I'm intrigued enough by the ending, that i've already requested the next two books in the trilogy to see what happens next

I always like sci-fi and dystopian fiction, and this world really does a good job of drawing you in.

I did like the fact that hearing people's thoughts was given a decidedly negative angle and the effect on various people was well portrayed.

I did like the fact that hearing people's thoughts was given a decidedly negative angle and the effect on various people was ..."
I'm with you, Coralie

Todd is many ways a typical young teen – full of anxiety about growing up, certain he knows much more than he actually does, prone to rash actions, and lacking impulse control. My stars, but he got on my nerves. His use of vulgar language and everyone’s lack of grammatical English just made my teeth hurt. Add the “spooky” atmospheric music /sound effects to the audio and the cliff-hanger ending and … well, I can’t give negative stars … Can I?
Full Review HERE

A good book, and I'm sure I'll pick the next one up from the library soon.

I did like the fact that hearing people's thoughts was given a decidedly negative angle and the effect on various people was ..."
I agree with you here. There were too many things going on to really get into this, and I couldn't ever get used to the intentional misspellings. I'm a teacher, for crying out loud! I can't turn that off!
I may or may not continue with the series.

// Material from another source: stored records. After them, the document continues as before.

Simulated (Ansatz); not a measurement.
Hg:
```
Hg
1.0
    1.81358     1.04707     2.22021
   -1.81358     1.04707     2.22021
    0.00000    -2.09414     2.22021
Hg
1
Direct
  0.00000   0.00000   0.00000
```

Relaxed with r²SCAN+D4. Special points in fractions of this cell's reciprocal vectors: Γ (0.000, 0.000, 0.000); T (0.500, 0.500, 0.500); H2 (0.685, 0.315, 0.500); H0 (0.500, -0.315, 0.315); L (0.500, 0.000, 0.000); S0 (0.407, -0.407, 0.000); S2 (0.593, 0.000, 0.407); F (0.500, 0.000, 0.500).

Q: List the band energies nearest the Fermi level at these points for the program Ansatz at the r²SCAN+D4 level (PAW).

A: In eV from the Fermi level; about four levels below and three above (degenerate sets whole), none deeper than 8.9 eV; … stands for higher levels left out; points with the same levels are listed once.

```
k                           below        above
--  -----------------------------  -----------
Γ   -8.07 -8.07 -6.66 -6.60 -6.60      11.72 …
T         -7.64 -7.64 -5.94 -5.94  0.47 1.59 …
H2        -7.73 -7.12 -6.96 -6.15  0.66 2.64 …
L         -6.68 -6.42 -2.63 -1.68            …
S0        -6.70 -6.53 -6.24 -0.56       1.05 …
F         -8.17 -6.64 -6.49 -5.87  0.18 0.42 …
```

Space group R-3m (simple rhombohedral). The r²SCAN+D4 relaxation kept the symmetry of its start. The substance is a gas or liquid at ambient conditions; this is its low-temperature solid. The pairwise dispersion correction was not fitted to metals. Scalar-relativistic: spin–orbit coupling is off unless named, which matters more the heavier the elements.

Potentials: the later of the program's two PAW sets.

Yes to all of that! I was not a fan of this book. Not because of the spelling (if anything, I expected it to be worse!) but because of the inescapable despair that runs through it.
This book should be re-titled “The Knife of Never Giving the Poor Kid a Break.” Seriously, did a single good thing happen to Todd without the universe turning around and bringing something upon him that’s ten times worse than what he just survived? And what’s with the quasi-immortal preacher? Somehow, I wouldn’t be surprised if he turns up again in the next book. (The sequel which I will not be reading anytime soon because I can’t handle another reading experience like this. Suspenseful, yes, but leaving you with soul-crushing despair and the certainty that evil always wins.)

I enjoyed this story - a dystopic, high adventure! What's not to like?? I sort of wished that of all the Noise out there, we would not have been tuned in to Manchee's.
Todd and Viola's journey to Haven was the best part and I loved Todd's character. I imagined him as a sort of a Huck Finn type of boy and actually, was reminded heavily of the Mark Twain character...down to the dialectic writing.
I'm interested in reading on in the series....if I can make it fit into the next challenge, that is.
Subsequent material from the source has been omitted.